Is it possible for one small change in thinking or behavior to change your entire outlook or experience of life? "Why yes, yes, it is!" I would answer, for I have seen it with my own eyes--or rather, heard it with my own ears--over the past month or so.
You see, I am a morning person. I am not necessarily a "morning person" in the traditional sense of the word. In fact, I used to be quite efficient and productive in the evening hours, those precious few hours when little ones are in bed and you can get stuff done without them under foot! However, sometime over the past decade, I have turned into a morning person. Those "little ones" grew up, so the evening hours are no longer the time that they are asleep in their beds. Perhaps even more significantly, though, I hit middle age--that blessed time when, apparently, women begin to wake up at ridiculous times in the wee morning hours as a result of some mean hormonal trick that hits a few years before menopause does. (Nobody tells you this, mind you. You don't find out that this happens to everyone until you start to mention it to your other middle-aged friends. Then they look at you like, "What? You didn't know that?!")
At any rate, when I awaken nightly--sometime between the hours of 2:00 and 4:00 AM--sometimes I am able to go back to sleep and sometimes I am not. Most mornings, I stagger to the bathroom for the cruel-hormonal-nature-trick need-to-pee that has awakened me, then climb back into bed and drift back off to sleep. But some mornings, my mind wakes up as my body does, and I can't control the racing thoughts that fill my mind and demand that my day begin RIGHT NOW.
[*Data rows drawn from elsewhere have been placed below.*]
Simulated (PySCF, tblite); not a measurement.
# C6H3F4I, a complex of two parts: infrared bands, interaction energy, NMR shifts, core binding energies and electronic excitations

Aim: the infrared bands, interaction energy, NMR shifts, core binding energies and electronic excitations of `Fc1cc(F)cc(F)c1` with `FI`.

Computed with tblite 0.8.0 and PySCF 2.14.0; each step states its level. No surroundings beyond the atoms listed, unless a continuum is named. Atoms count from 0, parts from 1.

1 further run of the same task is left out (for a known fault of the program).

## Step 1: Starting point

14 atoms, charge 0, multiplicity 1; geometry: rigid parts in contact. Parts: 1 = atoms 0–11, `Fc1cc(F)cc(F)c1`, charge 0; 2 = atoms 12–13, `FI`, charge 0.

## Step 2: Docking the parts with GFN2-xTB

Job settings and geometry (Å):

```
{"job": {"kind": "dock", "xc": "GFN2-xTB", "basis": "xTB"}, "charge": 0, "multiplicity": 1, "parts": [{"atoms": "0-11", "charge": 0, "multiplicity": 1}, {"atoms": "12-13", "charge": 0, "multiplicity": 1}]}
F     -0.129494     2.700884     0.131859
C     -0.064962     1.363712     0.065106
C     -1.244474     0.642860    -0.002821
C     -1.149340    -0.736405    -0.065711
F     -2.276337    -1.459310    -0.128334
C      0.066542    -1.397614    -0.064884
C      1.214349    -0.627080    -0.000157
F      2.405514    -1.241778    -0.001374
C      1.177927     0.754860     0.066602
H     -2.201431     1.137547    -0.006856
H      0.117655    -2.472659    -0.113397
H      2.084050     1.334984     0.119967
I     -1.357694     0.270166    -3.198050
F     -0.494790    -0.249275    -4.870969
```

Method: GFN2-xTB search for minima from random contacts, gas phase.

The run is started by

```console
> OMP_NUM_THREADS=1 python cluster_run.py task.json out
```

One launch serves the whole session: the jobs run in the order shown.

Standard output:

As you can see, on these mornings, I can have been awake with any number of things (doing the day's devotional reading, praying for the day's requests and needs, practicing my Scripture memory verses, reading a book, grading papers, answering emails, catching up on Words with Friends games, trolling Facebook, looking over the calendar, etc. etc. etc.) for several hours by the time my husband rolls over and begins to drowse awake just before his alarm rings at 5:00 AM. For years now, I have had the terrible habit, apparently, of hitting him with whatever urgent thought is occupying my mind, as soon as his alarm goes off for the day. He is greeted, thanks to me, by urgency and panic-inducing tones regarding some serious thing I've been pondering and planning for hours. Not fun!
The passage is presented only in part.